Because these projects sit inside existing corridors, they face fewer siting fights and can be permitted faster. They also deliver measured benefits that support cost allocation. Expect regulators to ask for right-sizing analyses as a condition for approving greenfield routes.

Multi-state corridors, finally with a playbook

The order gives multi-state lines a clearer process. Two design features matter most.

  • Upfront cost allocation. Picking the bill split in advance removes the single biggest source of delay. States can file an agreement and ask FERC to approve it. That certainty unlocks financing.
  • Scenario-driven selection. When a corridor naturally solves identified future needs, such as winter reliability and summer congestion relief across a seam, it is easier to justify on consumer grounds rather than on abstract policy grounds.

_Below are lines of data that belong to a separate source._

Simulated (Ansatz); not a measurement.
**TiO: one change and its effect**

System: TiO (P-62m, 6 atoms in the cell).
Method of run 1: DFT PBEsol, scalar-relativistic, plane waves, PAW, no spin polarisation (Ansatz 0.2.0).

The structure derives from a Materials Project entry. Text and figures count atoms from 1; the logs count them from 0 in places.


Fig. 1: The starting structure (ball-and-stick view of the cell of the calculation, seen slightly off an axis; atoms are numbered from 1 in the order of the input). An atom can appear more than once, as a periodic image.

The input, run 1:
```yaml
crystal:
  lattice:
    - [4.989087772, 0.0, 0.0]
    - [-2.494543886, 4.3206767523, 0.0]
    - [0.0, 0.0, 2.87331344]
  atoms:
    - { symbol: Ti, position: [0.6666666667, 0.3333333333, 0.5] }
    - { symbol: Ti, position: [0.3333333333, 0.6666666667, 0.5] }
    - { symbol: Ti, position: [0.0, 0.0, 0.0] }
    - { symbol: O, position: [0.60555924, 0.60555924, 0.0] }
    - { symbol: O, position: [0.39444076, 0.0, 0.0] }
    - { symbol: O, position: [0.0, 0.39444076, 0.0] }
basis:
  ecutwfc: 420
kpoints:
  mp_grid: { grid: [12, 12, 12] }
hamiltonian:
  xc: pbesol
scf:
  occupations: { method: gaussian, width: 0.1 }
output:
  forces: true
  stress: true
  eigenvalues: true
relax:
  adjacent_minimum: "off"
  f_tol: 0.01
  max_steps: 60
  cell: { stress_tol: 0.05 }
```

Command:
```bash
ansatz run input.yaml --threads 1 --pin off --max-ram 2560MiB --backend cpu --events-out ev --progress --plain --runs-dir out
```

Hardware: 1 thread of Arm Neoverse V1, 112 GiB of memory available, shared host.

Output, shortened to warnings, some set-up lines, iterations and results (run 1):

Cross-seam examples to test in scenarios include MISO-PJM ties that cut winter risk and reduce curtailments, SPP connections into the Western Interconnection that move wind west-to-east during heat waves, and upgrades to New England ties that support offshore wind variability. The names and routes will differ by region, but the pattern is the same: find the least-regret corridors that solve multiple problems at once.

Where federal designations and financing will accelerate first in 2026

The Department of Energy has focused its National Interest Electric Transmission Corridor designation process on three high-priority areas, and it has published a schedule that points to 2026 as the year draft designation reports and draft environmental documents land. See the DOE’s NIETC designation process.

The three areas to watch:

  1. Lake Erie-Canada
  • Why it is promising. The corridor targets a congested, weather-exposed part of the grid where cross-lake connections and onshore reinforcements can reduce outages and ease winter and summer peaks.
  • Who is involved. Expect planning coordination among PJM states and Ontario counterparts, plus merchant developers with high voltage direct current experience. Existing lakebed and shoreline rights-of-way shorten timelines compared with entirely new inland routes.
  • What could move in 2026. Draft designation plus parallel regional planning selections would allow capacity contracts or other federal tools to backstop financing and accelerate permitting.
  1. Southwestern Grid Connector
  • Why it is promising. The corridor spans parts of Colorado and New Mexico, with strong wind and solar resources seeking paths to load. It is also where east-west seams can transfer power during extreme weather.
  • Who is involved. Western utilities, public power, and cooperatives, including those tied into the Southwest Power Pool’s expanding footprint, will be central. Federal land managers will also matter because much of the terrain touches public lands.
  • What could move in 2026. Draft designation plus early rights-of-way agreements, with capacity contracts that de-risk merchant exposure and help projects break ground in 2026 or 2027.
  1. Tribal Energy Access
  • Why it is promising. Many Tribal Nations face chronic under-investment in transmission. Targeted corridors that connect Tribal load and resource areas to regional backbones can unlock reliability benefits and economic development.
  • Who is involved. Tribal utilities and authorities, the Western Area Power Administration, and neighboring investor-owned and cooperative utilities. Government-to-government consultation will be central, and the process must be led with respect and consent.
  • What could move in 2026. Draft designation alongside federal technical assistance and early community benefits agreements. Expect right-sizing of existing federal corridors to be attractive where feasible.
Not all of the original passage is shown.